If in a metric space a sequence converges to both $x$ and $y$, prove $x = y$

Question

I just started reading about metric spaces and am finding it hard to use all the definitions to come up with a proof. Would appreciate some help!

Answer 1

Hint: Use the triangular inequality. $$ d(x,y) \leq d(x,x_N) + d(x_N,y) < \epsilon, $$ where $N$ is sufficiently large such that $d(x,x_N)<\epsilon/2$ and $d(y,x_N)<\epsilon/2$.

Now since $\epsilon$ is arbitrarily small, $d(x,y)=0$ which implies $x=y$.

Answer 2

If $d(x_n,x) \to 0$ and $d(x_n,y) \to 0$ , then (triangle inequality !):

$0 \le d(x,y) \le d(x, x_n)+ d(x_n,y)$ for all $n$.

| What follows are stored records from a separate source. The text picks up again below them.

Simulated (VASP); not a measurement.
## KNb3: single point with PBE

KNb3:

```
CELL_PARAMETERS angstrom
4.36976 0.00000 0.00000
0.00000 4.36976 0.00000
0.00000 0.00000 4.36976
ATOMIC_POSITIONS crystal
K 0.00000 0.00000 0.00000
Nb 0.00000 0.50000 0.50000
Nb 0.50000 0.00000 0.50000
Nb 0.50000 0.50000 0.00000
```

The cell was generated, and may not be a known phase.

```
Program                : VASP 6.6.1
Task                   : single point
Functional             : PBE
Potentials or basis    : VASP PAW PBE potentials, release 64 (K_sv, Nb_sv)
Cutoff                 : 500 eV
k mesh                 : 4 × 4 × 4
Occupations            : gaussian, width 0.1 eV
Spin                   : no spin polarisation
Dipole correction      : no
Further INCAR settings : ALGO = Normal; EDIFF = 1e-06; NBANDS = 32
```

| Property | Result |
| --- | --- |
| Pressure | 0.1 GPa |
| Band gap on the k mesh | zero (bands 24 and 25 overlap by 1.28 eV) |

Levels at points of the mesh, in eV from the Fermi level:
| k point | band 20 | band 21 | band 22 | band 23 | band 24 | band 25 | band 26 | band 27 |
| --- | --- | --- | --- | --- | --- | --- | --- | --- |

With $ n \to \infty$ we get $d(x,y)=0$, hence $x=y$.

Answer 3

The proof is identical to the following proof Just replace x and y by l and m

Her you are

Suppose that $L \neq M$. Let $\epsilon = |L - M|/2 > 0$. By hypothesis exists $N_1 \in \mathbb{N}$ such that $$ |a_n - L| < \dfrac{|L - M|}{2} \quad \text{if} \quad n \geq N_1 $$ By hypothesis, exists $N_2 \in \mathbb{N}$ such that $$ |a_n - M| < \dfrac{|L - M|}{2} \quad \text{if} \quad n \geq N_2 $$ Let $N = \max\{N_1,N_2\}$. If $n \geq N$, then by the triangle inequality $$ |L - M| = |(a_n - L) - (a_n - M)| < |a_ n - L| + |a_n - M| < 2\cdot \dfrac{|L - M|}{2} = |L - M| $$ Contradition!